Surprised by Jessie

May 12, 1999

In a pleasant little twist on circumstances, it happens that my devotional guide, which usually provides fodder for this space, prompted yesterday’s piece in the “general matters” section of my journal. Today I find myself writing in the “spiritual matters” section something born of a prompt in my more secular writing guide, Prayers to the Moon.

Make a list of simple pleasures, it suggests, and provides a “starter list,” in case a particular reader might not be able to recognize one when she sees it: a peaking blossom, a cloud splashed by the setting sun, a letter from a friend, unexpected praise or recognition.

It’s good weather for noticing the first two sorts. I recently wrote about letters received and sent, and have taken great joy in the responses those pieces elicited. And it happens that a recent experience of “unexpected praise and recognition” continues to fill me with warmth three days after its occurrence.

Sunday was Mother’s Day, but it was also a “Slump Sunday” at church. Both pastors and their younger children had traveled to Georgia to attend the college graduation of their oldest child. Although the supply pastor we had was warm and had a preaching style not unlike that which we are used to, many parishioners regard such a service the way many of us regarded the presence of a substitute teacher in our favorite class at school, and take a weekend off.

To tell you the truth, I might not have been there myself if I hadn’t agreed to teach the second grade Sunday School class for a friend who has moved away, and if my daughter had not been scheduled to be the acolyte at the late service

So I sat alone in the pew, my mind more on the activities I planned for the coming week than on the prayers or the sermon. I sang along with the hymn before the creed because it used the Hyfrodol tune, one of my favorites. And I did become aware during the Prayers of the Church, where we mention aloud or in our hearts our special intentions — I rarely let an opportunity pass to make God aware of those concerns of mine he needs to be looking after.

And then came “Sharing God’s Peace.” This is where you turn to those around you, extend your hand, and verbalize a greeting. In a friendly, outgoing congregation like ours, this feature of the service means you get out of your pew, walk around, hug people, perhaps even bestow and receive a genuine kiss.
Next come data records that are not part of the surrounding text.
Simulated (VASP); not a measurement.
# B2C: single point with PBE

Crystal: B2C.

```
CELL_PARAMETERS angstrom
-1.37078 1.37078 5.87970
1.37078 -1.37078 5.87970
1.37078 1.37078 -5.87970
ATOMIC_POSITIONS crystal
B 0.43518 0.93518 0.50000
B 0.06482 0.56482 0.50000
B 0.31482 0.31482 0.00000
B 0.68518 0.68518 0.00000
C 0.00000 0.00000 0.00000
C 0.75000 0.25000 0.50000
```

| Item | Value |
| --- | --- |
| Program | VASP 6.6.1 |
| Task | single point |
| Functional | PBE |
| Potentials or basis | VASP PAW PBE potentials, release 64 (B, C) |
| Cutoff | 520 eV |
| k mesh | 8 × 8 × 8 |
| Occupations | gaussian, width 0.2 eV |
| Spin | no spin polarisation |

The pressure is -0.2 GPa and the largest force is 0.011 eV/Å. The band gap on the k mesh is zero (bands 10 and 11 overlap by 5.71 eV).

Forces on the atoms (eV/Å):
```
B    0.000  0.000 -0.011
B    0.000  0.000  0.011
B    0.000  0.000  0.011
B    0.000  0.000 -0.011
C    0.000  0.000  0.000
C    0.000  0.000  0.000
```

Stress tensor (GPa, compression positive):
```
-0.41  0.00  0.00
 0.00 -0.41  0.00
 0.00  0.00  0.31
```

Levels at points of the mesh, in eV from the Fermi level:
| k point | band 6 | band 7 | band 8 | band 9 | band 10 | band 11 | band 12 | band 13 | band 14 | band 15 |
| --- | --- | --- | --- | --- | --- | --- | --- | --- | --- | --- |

I’m very much an introvert, and this feature of the service is still difficult for me, even after twenty years, so much so that I still sometimes use this moment as a bathroom break. (I have one friend who so dislikes “that kiss thing” that it was the deciding factor in making her a mailing list member of her congregation rather than an active one. Another friend, also a Practicing Introvert, describes the way they do it at his home church in conservative Johnstown, Pennsylvania as “the glance of peace.”)

Part of my difficulty with “that kiss thing” is a suspicion, rooted somewhere in a painful past experience, that no one really wants to greet me, that I’m part of the wallpaper and it’s best if I just don’t call attention to myself. These bits of poor self-image and a tendency toward self-deprecation can be surprisingly hard to overcome, despite a life situation full of  joy and affirmation.

I shook hands with the people sitting in front of me, and those behind. Sitting at the far end of my pew were a man and his daughter. Jessie is a year ahead of my daughter at the same school. I’ve been on committees and in activities with her parents, but I wouldn’t say I  know them, or Jessie, well.

I reached over Jessie’s head to greet her father. I was about to fold myself back into introvert mode when Jessie slid over, put her arms around me, and said, “Hi! Happy Mother’s Day!”

It was a gesture so genuine and so unexpected that tears welled up in my eyes. I joined this congregation in part because it was a neighborhood congregation, full of kids my daughter’s age who went to her school — sort of a recreation of the best of my Catholic upbringing, where school and church were the same thing. In doing so I’d left, with reluctance, a group where my spiritual needs were being served, but not necessarily Lynn’s.

It is rare that we get exactly what we bargain for in making a life decision. Rarer still do we get more. Today I thank Jessie for showing me that.